My daughter and her family stayed with us for a month waiting for their household stuff to reach Ireland. It was great fun and everybody pitched in so the group wouldn’t be buried under wet towels and dirty dishes.
I appreciated everyone’s efforts because, sadly, I am not an easy person to help. “You have a lot of rules,” my daughter offered.
I do. I know that. Not rules, exactly, but there are ways I prefer to have things done, ways I want things organized.
You’ve all heard the adage about having too many cooks in the kitchen. This is not an issue for me. I’ll let anybody cook for me any time. Haul out the pots and pans, fire up the stove, mix and measure to your heart’s content, but when it comes time to clean up, I get twitchy.
Both of my daughters put everything in the dishwasher – plastic cups, steak knives, the pot from their coffeemaker. Maybe it’s a generational thing, but I can’t bring myself to do that. After a meal, there are things that go in the dishwasher and things that I hand wash. Sometimes the hand wash items outweigh the dishwasher crowd. It makes for more work, but it’s worth it. The soup kettle I got as a shower present 40 years ago is still in play, the handles on my steak knives are not bleached out, and my plastic cups are not pitted or warped. All this extra effort is just part of my routine, but when I impose this system on an outsider who has kindly offered to help wash up, I feel like an ungrateful lout.
It’s the same with the laundry. I hang dry 90 percent of my clothes, because then my slacks do not shrink, my T-shirts do not fade, and my unmentionables do not wind up as a giant stretched-out wad of Lycra. I fold the bath towels in thirds lengthwise, then in half and half again because it makes them unfurl properly when thrown over the shower door. Again, it’s a nifty system if I’m the one doing the laundry, but an obsessive imposition for a helper bee.
In the dishwasher, I position the short glasses closest to the sink and the tall glasses on the far side because it eliminates the reach when you add things later on. I put the knives together and the spoons together because, well, why wouldn’t you? During the unloading process, knives go with knives and spoons go with spoons in the silverware drawer. Why make it harder than it has to be later on?

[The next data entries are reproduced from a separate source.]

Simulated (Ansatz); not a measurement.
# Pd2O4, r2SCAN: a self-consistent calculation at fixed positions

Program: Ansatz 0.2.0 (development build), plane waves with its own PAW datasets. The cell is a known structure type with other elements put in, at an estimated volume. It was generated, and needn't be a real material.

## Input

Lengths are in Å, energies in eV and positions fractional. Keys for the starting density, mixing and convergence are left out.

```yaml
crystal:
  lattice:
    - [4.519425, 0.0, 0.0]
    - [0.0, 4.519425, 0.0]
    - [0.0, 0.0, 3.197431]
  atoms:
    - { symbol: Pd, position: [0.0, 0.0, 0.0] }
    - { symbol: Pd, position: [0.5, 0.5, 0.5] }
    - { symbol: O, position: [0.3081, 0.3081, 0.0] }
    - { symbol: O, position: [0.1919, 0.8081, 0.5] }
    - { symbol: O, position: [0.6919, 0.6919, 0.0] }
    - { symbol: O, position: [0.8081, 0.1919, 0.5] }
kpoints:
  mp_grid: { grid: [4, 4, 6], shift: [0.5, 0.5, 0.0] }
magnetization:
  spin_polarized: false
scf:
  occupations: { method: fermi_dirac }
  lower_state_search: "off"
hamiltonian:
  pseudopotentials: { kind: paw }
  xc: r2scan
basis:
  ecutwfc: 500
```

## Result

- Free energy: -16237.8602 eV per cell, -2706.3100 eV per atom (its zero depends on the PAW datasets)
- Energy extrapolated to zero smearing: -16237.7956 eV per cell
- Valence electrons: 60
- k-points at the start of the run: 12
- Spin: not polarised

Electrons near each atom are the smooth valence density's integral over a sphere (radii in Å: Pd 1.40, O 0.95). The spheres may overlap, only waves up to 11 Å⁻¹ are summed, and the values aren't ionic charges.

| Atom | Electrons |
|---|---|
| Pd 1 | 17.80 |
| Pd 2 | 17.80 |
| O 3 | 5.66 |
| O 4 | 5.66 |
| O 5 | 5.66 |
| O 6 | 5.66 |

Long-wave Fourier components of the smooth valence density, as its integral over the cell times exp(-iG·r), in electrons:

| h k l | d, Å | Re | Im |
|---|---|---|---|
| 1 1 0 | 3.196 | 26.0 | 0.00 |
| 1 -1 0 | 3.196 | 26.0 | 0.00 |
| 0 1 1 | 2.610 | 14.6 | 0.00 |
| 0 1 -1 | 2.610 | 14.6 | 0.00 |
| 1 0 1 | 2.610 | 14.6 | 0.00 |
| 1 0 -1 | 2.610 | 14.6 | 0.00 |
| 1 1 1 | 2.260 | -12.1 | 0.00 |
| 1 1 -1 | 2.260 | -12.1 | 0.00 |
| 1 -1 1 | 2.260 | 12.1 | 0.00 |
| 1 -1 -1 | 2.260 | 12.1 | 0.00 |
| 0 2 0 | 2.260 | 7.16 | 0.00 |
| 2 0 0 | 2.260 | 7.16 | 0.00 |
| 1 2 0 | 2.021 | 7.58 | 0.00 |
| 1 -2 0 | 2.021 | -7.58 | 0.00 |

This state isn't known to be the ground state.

I know, I know, I need to loosen up a bit, and I try. I do. Sometimes, after a particularly big meal, I even call in my husband, Harold, to work his clean up magic. I call him the Dishwasher Whisperer because, motivated by a strong distaste for hand washing, he has developed the ability to squeeze a table’s worth of dishes into a single load. There’s no real planning, just a can-do MacGyver approach, but it works. I applaud the man’s finesse, but I do it from the other room because I cannot bring myself to watch.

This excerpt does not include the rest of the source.